In United States V. Walter, supra, it was in substance said of these ladder tapes that if the respective parts had been separately woven, and then fastened together to produce the article as imported, it might have been regarded as a manufacture of tapes, but that the fact was the entity of the parts as tapes had never existed.
Now, if we assume that both the long and the short pieces, above described, might be, if separately produced, regarded as fabrics within the meaning of paragraph 262, their subsequent combination to produce ladder tapes would seem to be a manufacture of such fabrics, but the fact here is that their entity as such separate fabrics has never existed. In their first appearance they were fastened together, and they have ever since so remained.
The manufacturer, for purposes of trade, economy in fabrication or otherwise, has seen fit to produce, not the separate pieces of which the article is composed, and then unite them, but the united pieces as an entirety, and then finish it by hand. This entirety is designed, and by its construction set apart for a single use, namely, as one of the materials for the manufacture of Venetian blinds.

The Tariff Act of 1922, paragraph 913, contained a provision for “Fabrics with fast edges not exceeding twelve inches in width”, and in addition contained the provision, “and articles made therefrom”, said provisions being identical with those here under consideration in paragraph 912 of the Tariff Act of 1930. However, no case involving merchandise of the character here under consideration arose in this court under the provisions of said Tariff Act of 1922.

Thus, while merchandise identical with that here involved has been before this court four times, this is the first case respecting such merchandise involving the construction of the language “Fabrics, with fast edges, not exceeding twelve, inches in width, and articles made therefrom.”

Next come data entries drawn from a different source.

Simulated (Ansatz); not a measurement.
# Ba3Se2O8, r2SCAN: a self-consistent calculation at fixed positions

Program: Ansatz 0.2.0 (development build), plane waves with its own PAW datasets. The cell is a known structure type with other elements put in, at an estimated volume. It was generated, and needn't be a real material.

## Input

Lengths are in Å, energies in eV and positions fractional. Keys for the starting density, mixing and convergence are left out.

However, a very similar provision, in principle, was before us in the case of Curtis & Von Bernuth Mfg. Co. v. United States, 22 C. C. P. A. *24(Customs) 651, T. D. 47633. This case arose under the Tariff Act of 1930, paragraph 1111 of which contains a provision for “Blankets, and similar articles (including carriage and automobile robes and steamer rugs) made of blanketing, as units or in the piece, finished or unfinished * * The merchandise there involved consisted of “steamer rugs” and “automobile robes.” They were classified by the collector under the above-quoted provision of paragraph 1111. They were claimed by the importer to be dutiable as manufactures of wool under paragraph 1120. The method of manufacture of the article there involved is described in the opinion as follows:

On the trial below it was established that the involved articles were manufactured directly from yarns; that they were woven in lengths of about 50 to 60 yards; that the loom on which they were woven had an attachment, which, after the cloth had been woven to a length of seventy-two inches, automatically omitted the weft threads for a fixed distance of abóut eight to ten inches; that when the weaving process was finished, as stated by counsel for appellant in their brief, “the result was a series of individual steamer rugs [the automobile robes were produced in the same manner] separated from each other every seventy-two inches by eight or ten inches of unfilled warp threads”; that after the weaving process, the articles were removed from the loom, “washed, teazled, fulled, and finished”, and the individual articles separated from each other by cutting through the middle of the space from which the weft threads had been omitted; that, thereafter, the unfilled warp threads at the ends of the individual articles were rolled together and made into fringes; that, with the exception of the attachment, which automatically omitted the filling threads every seventy-two inches, and the possible exception of width, the machinery, including the weaving process, by which the involved articles were made was precisely the same as is used in the manufacture of blanketing; and that the quality of the finished product depends upon the grade of wool used.

We sustained the claim of the importer that the involved- articles were not made of blanketing. We quote further from the opinion:

We think it is clear from what has been said that the involved articles were not made of blanketing. If they have been imported in running lengths, each individual article being fixed with certainty, we dare say that no one would suggest that they were not dutiable as individual articles. See United States v. M. H. Rogers, Inc., 18 C. C. P. A. (Customs) 271, T. D. 44448.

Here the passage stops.